Tipsheet

Did This Issue Catapult Japanese Conservatives to a Landslide Win in Their Elections?

The recent electoral victory for the Japanese Right was overwhelming. Prime Minister Sanae Takaichi attained a supermajority in the snap election, which took many, including her own party members, by surprise. Although perceived as a strategic gamble, it proved to be successful (via NBC News):

Takaichi, who took office in October after being elected leader of the governing Liberal Democratic Party (LDP), surpassed the 310 seats needed for a supermajority in the 465-seat lower house, Japanese public broadcaster NHK reported from the official election count Sunday evening. The supermajority allows her ruling coalition to override the upper house, where it lacks a majority. 

An NHK exit poll as voting ended earlier Sunday projected the LDP would win 274 to 326 seats. The party and its coalition partner, Ishin, were projected to win a combined 302 to 366 seats as voters turned out amid freezing temperatures in a rare winter election. 

The far-right Sanseito party, which promises to put “Japanese first,” was projected to take up to 14 seats, according to the exit poll, which would quadruple its numbers but fall short of the 30 it had targeted. 

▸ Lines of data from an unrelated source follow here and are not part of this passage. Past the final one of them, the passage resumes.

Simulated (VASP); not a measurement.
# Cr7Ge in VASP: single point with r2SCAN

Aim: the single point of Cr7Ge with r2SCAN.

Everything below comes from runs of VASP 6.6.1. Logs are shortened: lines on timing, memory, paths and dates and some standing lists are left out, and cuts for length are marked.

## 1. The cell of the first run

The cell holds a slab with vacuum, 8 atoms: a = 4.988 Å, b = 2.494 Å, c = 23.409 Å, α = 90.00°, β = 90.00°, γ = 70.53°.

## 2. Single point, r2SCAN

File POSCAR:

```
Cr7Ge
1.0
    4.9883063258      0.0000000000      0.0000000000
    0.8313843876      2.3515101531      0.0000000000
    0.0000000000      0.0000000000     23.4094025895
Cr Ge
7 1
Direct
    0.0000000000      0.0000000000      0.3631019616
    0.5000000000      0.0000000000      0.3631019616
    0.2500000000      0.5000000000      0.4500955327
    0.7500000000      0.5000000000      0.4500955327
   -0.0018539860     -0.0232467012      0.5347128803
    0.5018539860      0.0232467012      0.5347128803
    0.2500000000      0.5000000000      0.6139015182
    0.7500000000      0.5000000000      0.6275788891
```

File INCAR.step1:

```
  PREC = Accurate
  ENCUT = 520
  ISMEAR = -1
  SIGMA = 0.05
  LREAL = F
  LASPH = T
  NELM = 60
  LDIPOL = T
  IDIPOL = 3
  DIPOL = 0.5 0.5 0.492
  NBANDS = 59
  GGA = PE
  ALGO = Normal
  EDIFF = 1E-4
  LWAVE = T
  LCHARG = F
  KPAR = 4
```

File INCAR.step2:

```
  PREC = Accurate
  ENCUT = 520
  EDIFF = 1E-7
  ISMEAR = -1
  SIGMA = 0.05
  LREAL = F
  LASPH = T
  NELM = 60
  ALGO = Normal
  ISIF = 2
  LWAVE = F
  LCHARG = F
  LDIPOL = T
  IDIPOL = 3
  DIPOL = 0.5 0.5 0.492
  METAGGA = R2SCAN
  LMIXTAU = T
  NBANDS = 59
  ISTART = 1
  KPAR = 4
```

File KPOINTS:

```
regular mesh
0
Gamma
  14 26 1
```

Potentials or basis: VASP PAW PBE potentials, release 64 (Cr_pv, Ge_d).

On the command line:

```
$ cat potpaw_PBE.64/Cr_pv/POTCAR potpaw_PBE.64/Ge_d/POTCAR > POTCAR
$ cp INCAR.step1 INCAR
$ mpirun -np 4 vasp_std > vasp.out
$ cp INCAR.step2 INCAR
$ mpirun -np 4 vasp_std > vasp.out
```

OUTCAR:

Speaking from LDP headquarters as the results came in, Takaichi said her party’s coalition with Ishin would continue, adding that she would place importance on fiscal sustainability and had no plans for a major cabinet reshuffle. 

President Trump congratulated Takaichi on her win, which clears the way for her tax cut proposal. Yet, some were noting how many of the conservative parties in Japan railed against increased immigration levels during the campaign (via NYT): 

Ms. Takaichi’s Liberal Democratic Party won in a landslide, securing a rare supermajority in the 465-member House of Representatives, the lower house of Japan’s bicameral Parliament, according to NHK, the public broadcaster. The party won 316 seats, up from 198, NHK said — the first time since World War II that a Japanese political party has won more than two-thirds of the seats. 

The result clears the way for Ms. Takaichi to enact a conservative agenda on defense and social issues and to strengthen her position on the global stage, with President Trump having given her candidacy a ringing endorsement. 

[…] 

Ms. Takaichi’s win comes as right-wing groups in Japan are gaining strength. Sanseito, a Japanese political party that shares some similarities to Mr. Trump’s MAGA movement, won 15 seats, up from two, according to NHK. The party has an outsize voice in national politics, and it has put pressure on Ms. Takaichi to move swiftly to raise stagnant wages and crack down on immigration. 

It’s an issue that animates the electorate, and Democrats here want open borders, criminal aliens running wild, and allowing these people to soak up federal benefits. Navigate that at your peril, guys.